Another Response to Keith Baker
by Stephen Krashen
University of Southern California
This paper continues a discussion of the merits of structured immersion,
begun by Baker (1998), who claimed that structured English immersion programs
have been successful. In my response to his paper (Krashen, 1999), I argued
that this claim was not supported by the research. Much of the research
Baker cited was unpublished and not available to readers, and in cases
in which data was available, his report of this data was inaccurate. Baker
(1999) responded to me and to Meier (1999). In this paper, I first respond
to points made in Baker (1999) on the issue of the claimed success of structured
immersion. Second, I respond to Mr. Baker's criticism of my work.
Part One: On the "Success" of Structured Immersion
In Baker (1998), structured immersion is defined as a program for limited
English proficient children in which:
- English "is used and taught at a level appropriate to the class
of English learners" (p. 199). In other words, there is an attempt
to make the input comprehensible (Krashen, 1982).
- Teachers "are oriented toward maximizing instruction in English
and use English for 70% to 90% of instructional time, averaged over the
first three years of instruction" (p. 199). Baker does not specify
how the first language is used.
I review here cases in which it was claimed that children in structured
immersion outperform comparison children in bilingual education. My view
is that none of these studies provides clear evidence that this is the
Baker (1999) continues to insist that children in structured immersion
in Uvalde, Texas, outperformed comparison children in bilingual education.
I pointed out that children in structured immersion only reached the 30th
percentile in grade 3, and then dropped to the 15th and 16th percentiles
in grades 5 and 6, a dismal performance. Baker (1999) claims that this
poor performance is irrelevant because "LE (late exit bilingual) children
did even worse" (p. 709). But a careful reading of the report (Becker
and Gersten, 1982; see also Gersten and Woodward, 1985) reveals no evidence
that the comparison group in this case had bilingual education. The decline
in scores of the structured immersion group remains serious counterevidence
to the claim that structured immersion has been successful.

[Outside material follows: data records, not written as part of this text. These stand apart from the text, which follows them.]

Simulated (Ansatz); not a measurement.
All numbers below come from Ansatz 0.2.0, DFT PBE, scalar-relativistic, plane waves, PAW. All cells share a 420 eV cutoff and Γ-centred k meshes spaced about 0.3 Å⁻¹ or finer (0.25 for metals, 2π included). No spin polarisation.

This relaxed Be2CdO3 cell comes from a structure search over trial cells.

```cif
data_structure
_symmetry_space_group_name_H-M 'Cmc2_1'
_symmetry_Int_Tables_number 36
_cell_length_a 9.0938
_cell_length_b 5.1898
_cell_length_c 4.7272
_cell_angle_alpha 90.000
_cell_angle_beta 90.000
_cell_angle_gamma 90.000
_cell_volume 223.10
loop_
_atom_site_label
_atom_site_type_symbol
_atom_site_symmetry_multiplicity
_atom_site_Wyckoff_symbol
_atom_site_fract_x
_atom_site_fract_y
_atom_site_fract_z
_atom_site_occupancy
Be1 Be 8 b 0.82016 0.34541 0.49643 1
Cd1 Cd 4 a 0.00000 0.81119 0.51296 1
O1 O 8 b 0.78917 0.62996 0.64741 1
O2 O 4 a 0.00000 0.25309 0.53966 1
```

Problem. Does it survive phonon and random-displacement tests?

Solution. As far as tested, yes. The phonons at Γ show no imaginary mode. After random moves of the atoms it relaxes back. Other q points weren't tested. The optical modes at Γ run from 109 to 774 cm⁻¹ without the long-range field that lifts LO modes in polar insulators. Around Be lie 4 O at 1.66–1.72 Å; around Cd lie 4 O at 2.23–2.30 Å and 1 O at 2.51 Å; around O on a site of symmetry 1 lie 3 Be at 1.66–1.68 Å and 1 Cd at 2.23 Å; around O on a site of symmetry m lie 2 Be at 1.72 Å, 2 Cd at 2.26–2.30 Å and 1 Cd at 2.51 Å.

Unnamed California District
This is another case in which it is claimed that structured immersion
children did better than those in bilingual education. The original report
is Gersten (1985). I pointed out that sample sizes were small in this study.
There were 28 children in the "immersion" group and 16 in bilingual
education. I also noted that no SES data was reported, that the bilingual
program was not described in any detail, and that the bilingual program
was highly unusual: The bilingual group included speakers of Korean, Vietnamese,
Samoan and Thai. I know of no district that provides bilingual education
in all of these languages. Baker (1999) only addresses the issue of sample
size, ignoring my other comments, noting that it is statistical significance
that counts, not sample size.
But there is a problem with this study. Gersten only compared the number
of immersion and bilingual students who performed at or above grade level
after grade 2. He found that more immersion students did so on the CTBS
Reading (75%, or 21), compared to the bilingual students (19%, or 3). This
is statistically significant. But we do not know how close the bilingual
students came to the criterion, and how far above it the immersion children
were. If three children fewer in the immersion group and three children
more in the bilingual group had made grade level, the chi square would
not have reached significance. The Language CTBS scores are even more fragile:
20/28 immersion and 7/16 made grade level. If one child more in the bilingual
education group had reached grade level, the difference would not have
been statistically significant. Conclusions in favor of a program should
be made of sterner stuff.
Gersten makes it clear that he had to make do with the data he had.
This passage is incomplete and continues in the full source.